Hanford cleaup slows while tanks leak, tratment plant stalls
Every day, up to three gallons of radioactive waste at Hanford seeps into the desert sand from underground tanks, not far from the Columbia River.
That has prompted Gov. Jay Inslee to tour the remote site along with buses full of officials and media that roll through a sea of sagebrush.
The buses slow near some of the leaking radioactive underground tanks. Tom Fletcher, who manages the containment farms, points out the various groupings.
“So T is right in front of us to the right, you can see the yellow barrier over it. And TY is right in front of us at about a 45-degree angle to the left.”
Nearby, Governor Inslee steps off his bus in chestnut cowboy boots. Here, staring through the tank farm’s cyclone fence, Inslee asks Fletcher about the waste.
“So as you would classify this, is this TRU or high level waste?” the governor asks.
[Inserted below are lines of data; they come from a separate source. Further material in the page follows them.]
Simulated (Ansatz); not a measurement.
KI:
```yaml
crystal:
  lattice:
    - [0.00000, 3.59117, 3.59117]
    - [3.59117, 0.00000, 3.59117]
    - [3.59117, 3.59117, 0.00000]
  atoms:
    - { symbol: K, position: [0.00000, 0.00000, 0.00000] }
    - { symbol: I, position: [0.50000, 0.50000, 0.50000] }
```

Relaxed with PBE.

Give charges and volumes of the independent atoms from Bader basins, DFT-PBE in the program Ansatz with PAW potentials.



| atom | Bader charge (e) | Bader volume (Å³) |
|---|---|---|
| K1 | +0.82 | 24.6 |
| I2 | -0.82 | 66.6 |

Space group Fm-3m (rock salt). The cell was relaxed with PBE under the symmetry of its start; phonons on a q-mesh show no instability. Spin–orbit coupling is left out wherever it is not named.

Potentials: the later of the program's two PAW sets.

“This is high-level waste. C-Farm is all high-level waste," says Fletcher.
A slow process slowed even more
Even the fastest government plans to get radioactive waste out of these aging underground tanks would take years. Inslee announces one idea on his tour: Ship some to New Mexico.
Back on the bus, Tom Fletcher says it’s hard to say how long that would take.
“… it would require permitting from New Mexico to be done as well as permitting from Washington state to be done," he explains. "And those are two unknowns.”
Now, the federal budget sequester is slowing work at Hanford even further. More than 200 employees were recently handed layoff notices. There could be 2,500 furloughs.
Unresolved technical issues
“What’s holding up progress at the Hanford site is the Department of Energy’s inability to resolve a host of technical problems surrounding the design of the waste treatment plant and the state of high-level waste storage tanks,” says U.S. Senator Ron Wyden of Oregon, chairman the Senate Energy Committee which watches over Hanford.
That waste treatment plant is a more than $12 billion factory that would bind-up the radioactive sludge in massive glass logs. The plant is more than half built. But safety concerns have idled major portions of the project.
“I believe before they start up those facilities again we need to have the safety and technical issues resolved,” says Donna Busche, a reluctant whistleblower and a top nuclear safety manager on the plant.
It's a big problem, she says. Since every tank is filled with different material, the government can’t tightly define what the waste will be like when it’s fed into the treatment plant. She says that’s a fundamental flaw because engineers still don’t know what the plant needs to handle.
Busche says it’s kind of like building a new home and not knowing what type of cook you are and what type of garbage disposal to buy.
“So if all you do is heat up microwave dinners, you just rinse out your plastic, the $69 model will be OK," she says. "If you’re a chef and you’re constantly cooking with new and exciting ingredients – you want the robust garbage disposal that can handle anything you put in there.”
Meanwhile, 56 million gallons of radioactive waste still brews away in leaking underground tanks in the middle of Washington’s desert. The next likely shepherd of these aging vessels is President Obama’s pick for Energy secretary Ernest Moniz. His confirmation hearing is scheduled for April 9.